Deep-Fried Beef Chimichangas With Guacamole - cooking recipe

Ingredients
    For the guacamole
    3 ripe avocados
    1 large red onion, diced
    2 serrano chilies, stems and seeds removed and chopped (use gloves to handle these)
    1/4 cup freshly chopped cilantro leaf
    1/4 cup fresh lime juice (1 or 2 limes depending on size)
    3 ripe tomatoes, seeds removed and diced
    3 garlic cloves, roughly diced
    salt & freshly ground black pepper
    For the chimichangas
    12 large flour tortillas
    1 1/2 cups shredded monterey jack cheese
    1 liter vegetable oil or 1 liter canola oil
    For the ground beef filling
    2 tablespoons olive oil
    1 large red onion, sliced
    3 lbs ground beef
    6 ounces tomato paste
    4 teaspoons chili powder
    2 teaspoons ground cumin
    2 teaspoons celery salt
    salt & freshly ground black pepper
Preparation
    Special equipment: Wooden skewers or round toothpicks
    Slice each avocado in half lengthwise, pop out seed and slip off the skin. Smash the avocado in a bowl and add onion, chiles, cilantro, lime juice, tomatoes, and garlic and mix well. Season with salt and pepper, cover, and let sit in refrigerator for a couple of hours to allow flavors to combine.
    Lay out tortillas and sprinkle about 1/8 cup cheese on each. Begin heating vegetable oil to 350 degrees F in deep-fryer.
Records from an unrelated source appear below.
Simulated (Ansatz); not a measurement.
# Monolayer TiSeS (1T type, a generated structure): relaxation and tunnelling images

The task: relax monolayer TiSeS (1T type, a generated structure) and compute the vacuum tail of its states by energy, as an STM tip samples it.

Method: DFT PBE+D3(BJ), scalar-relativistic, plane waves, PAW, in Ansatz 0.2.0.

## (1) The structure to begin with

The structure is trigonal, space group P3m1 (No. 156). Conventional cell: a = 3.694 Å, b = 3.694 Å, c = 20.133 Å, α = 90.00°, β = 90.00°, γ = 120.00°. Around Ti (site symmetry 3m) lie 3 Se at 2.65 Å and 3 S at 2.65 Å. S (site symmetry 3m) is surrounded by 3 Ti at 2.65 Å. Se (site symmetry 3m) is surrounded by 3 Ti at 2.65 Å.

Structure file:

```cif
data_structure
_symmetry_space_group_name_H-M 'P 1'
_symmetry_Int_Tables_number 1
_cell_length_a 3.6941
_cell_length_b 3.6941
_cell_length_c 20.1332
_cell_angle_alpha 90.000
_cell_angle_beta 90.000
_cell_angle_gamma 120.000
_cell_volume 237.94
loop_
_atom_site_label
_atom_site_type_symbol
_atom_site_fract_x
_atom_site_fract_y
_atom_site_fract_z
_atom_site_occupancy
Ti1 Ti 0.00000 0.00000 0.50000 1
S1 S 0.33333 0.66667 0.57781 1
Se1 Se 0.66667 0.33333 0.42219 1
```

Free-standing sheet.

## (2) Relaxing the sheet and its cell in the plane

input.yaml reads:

    In a large skillet heat olive oil over medium-high heat and saute onion until translucent. To this pan, add ground beef, tomato paste, chili powder, cumin, celery salt, and salt and pepper, and cook until browned. Divide meat mixture into equal amounts in the pan. Then using a slotted spoon to leave excess liquid behind, transfer meat mixture to the center of each tortilla and fold the tortilla into a closed packet and secure using a wooden skewer or round toothpicks. Deep fry chimichangas until golden brown. (Alternatively, you can skip the deep frying step altogether by arranging the chimichanga packets on a baking sheet and bake until cheese melts and tortillas begin to firm up, about 5 to 10 minutes in a preheated 350 degrees F oven.) Remove skewers/toothpicks before serving.